Editorial: 'We owe it to Lunney to deal fully with cowardly thugs'
The full account of the ordeal endured by Kevin Lunney, so bravely recounted, is a testament to one man's dignity and another's depravity.
Society demands that there is only one winner in this, and it can not be the thugs in the balaclavas. The State can not be a bystander in the face of such atrocity and brazen subversion of the law. The perpetrators of this sustained campaign of violence and intimidation are banking on creating collective fear.
It is they who should be living anxiously and constantly looking over their shoulders.
It would be appalling if this reign of brutality targeting decent civilians going about their lives is allowed to continue.
The greatest allies those who terrorise and threaten can have are silence and indifference.
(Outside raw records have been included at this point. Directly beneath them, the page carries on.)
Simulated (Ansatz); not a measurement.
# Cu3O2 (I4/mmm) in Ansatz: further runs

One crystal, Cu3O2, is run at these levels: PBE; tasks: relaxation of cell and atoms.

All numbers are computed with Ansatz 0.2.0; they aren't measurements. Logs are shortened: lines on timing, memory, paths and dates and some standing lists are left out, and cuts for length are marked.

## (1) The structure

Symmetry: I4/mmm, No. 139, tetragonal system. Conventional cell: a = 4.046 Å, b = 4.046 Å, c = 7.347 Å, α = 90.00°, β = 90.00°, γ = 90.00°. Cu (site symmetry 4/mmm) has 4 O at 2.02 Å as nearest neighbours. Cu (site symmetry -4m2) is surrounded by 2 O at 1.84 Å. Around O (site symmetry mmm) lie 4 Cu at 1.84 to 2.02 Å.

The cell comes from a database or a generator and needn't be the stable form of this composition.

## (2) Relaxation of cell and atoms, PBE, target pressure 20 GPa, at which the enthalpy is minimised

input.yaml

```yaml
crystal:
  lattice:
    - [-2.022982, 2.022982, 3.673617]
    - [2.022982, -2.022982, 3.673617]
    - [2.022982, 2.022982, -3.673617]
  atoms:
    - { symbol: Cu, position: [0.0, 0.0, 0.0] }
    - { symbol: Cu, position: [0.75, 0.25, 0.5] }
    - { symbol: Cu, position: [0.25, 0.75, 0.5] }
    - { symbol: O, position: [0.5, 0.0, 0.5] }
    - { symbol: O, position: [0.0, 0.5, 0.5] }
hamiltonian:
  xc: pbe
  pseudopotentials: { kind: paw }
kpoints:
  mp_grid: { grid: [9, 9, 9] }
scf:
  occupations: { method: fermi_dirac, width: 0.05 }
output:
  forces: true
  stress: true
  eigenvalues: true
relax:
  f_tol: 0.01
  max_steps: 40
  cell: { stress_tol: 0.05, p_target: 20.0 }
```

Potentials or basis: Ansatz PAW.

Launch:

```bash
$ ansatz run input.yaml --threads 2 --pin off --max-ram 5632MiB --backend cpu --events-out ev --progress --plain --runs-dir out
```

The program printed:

The fact that signs carrying threats were left untouched for so long is an affront to law and sent out all the wrong signals.
How much easier it is to stimulate a herd instinct of fear if you can convince people you can get away with it. For four years, the cowardly thugs behind these savage attacks have being doing exactly that.
Surely we owe it to Mr Lunney, his wife and six children to remind these thugs they have vastly overplayed their hand.
Anyone who thinks simply putting on a hood gives you licence to put families on the front line in a twisted power play needs to be vigorously disabused of the notion.
No one stands above the law.
These are small men, who think by visiting vicious and repulsive attacks on unarmed civilians they can attain great things for their own small ends.
Yesterday, Fianna Fáil leader Micheál Martin and former justice minister Michael McDowell appealed for the rule of law to assert itself in the Border region, while speaking on RTÉ.
A clear lapse in policing on both sides was highlighted. It is high time for the full armoury of the State to be deployed.
They advocated for a multi-agency approach once and for all to strip these shadowy figures of the ability to pose any further threat.
Their financial assets, and any other means they depend on, must be seized. Take away their means and you neutralise their threat.
Mr Lunney clearly believed his captors were working to a strict list of "brutally specific orders". The State must be even more specific.
No corner of this island can be regarded as "bandit country". We are not helpless and we can not be made look impotent by these criminals or their overlord who commands from the comfort of a safe distance.
Mr Lunney's brother, Tony, has said: "This needs to be resolved. This is not normal society. The only comfort will be when they are apprehended, put away."
It was important for people to see that the State is in control, he added.
On that point there should never have been any doubt.